Storm Could Worsen Guatemalan Food Crisis

Food shortages in Guatemala could reach critical levels due to the destruction caused by last week's tropical storm, officials say.

Tropical Storm Agatha, the first named storm of the season, ripped through Guatemala over Memorial Day weekend, leaving over 150 people dead and displacing some 400,000. The storm also hit Honduras and El Salvador, where some 30 people were reported dead.

Severe flooding, mudslides, and giant sinkholes near Guatemala City destroyed homes and buildings as well as thousands of crops of maize, sugar cane, coffee and bananas.

But even before Agatha hit, Guatemalans were already struggling with feeding their own families.
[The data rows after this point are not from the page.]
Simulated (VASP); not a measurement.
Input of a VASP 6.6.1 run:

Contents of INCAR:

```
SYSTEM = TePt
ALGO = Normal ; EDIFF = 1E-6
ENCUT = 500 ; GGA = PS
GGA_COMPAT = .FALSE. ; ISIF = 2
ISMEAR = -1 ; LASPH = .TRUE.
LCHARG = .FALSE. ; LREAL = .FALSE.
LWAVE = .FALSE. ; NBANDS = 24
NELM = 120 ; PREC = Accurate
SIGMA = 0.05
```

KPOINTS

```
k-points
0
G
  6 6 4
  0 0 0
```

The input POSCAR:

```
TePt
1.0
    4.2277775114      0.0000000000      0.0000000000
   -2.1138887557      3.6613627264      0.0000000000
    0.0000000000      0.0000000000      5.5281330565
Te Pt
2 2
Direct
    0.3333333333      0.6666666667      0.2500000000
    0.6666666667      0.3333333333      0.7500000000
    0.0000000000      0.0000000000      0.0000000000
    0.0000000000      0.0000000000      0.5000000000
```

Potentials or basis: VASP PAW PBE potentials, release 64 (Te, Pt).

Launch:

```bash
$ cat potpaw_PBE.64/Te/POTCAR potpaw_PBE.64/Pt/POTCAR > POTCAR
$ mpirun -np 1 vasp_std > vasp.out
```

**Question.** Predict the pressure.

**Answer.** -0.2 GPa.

Poverty in Guatemala has given the country the fourth highest rate of chronic malnutrition in the world, with small children being among the most affected. The United Nations' World Food Programme (WFP) feeds some 350,000 Guatemalans each year.

"We are facing a very difficult situation. Without doubt the food crisis is going to get worse and we can expect to see more cases of malnutrition," Rubelci Alvarado, programme manager with Save the Children told Reuters.

Food shortages in the country were exacerbated in recent years by severe droughts, high food prices, and a drop in donations from the international community.

Furthermore, Agatha hit the country during a time period between planting and harvesting known as the "lean season," when food supplies are at their lowest.

"The lean months are always especially risky," WFP spokesman Alejandro Lopez-Chicheri told Reuters. "The last harvest in Guatemala was not ideal and during the past months many families have already used up all their food stocks."

Additionally, many residents in Guatemala live in areas such as hillsides or riverbanks, which are deemed "high risk" to the effects of disasters such as floods and earthquakes.

José Escribá of the Guatemalan Geological Society says that land-use regulations must be put in place to mitigate the risks and effects of natural disasters.

"There are no serious policies to determine where the population should be situated. Everyone thinks that they can live anywhere they like, but these tragedies prove just the opposite," Escribá told IPS.

Meanwhile, support from the international community has begun to reach affected Guatemalans.

Millions of dollars of aid from some 18 countries, including a $3.7 million donation from the European Commission, has been pledged towards relief efforts, according to the Guatemalan government.

Several aid agencies, including the ACT Alliance, CARE, Catholic Relief Services, Christian Reformed World Relief Committee, Church World Service, and Save the Children are currently on the ground assisting victims.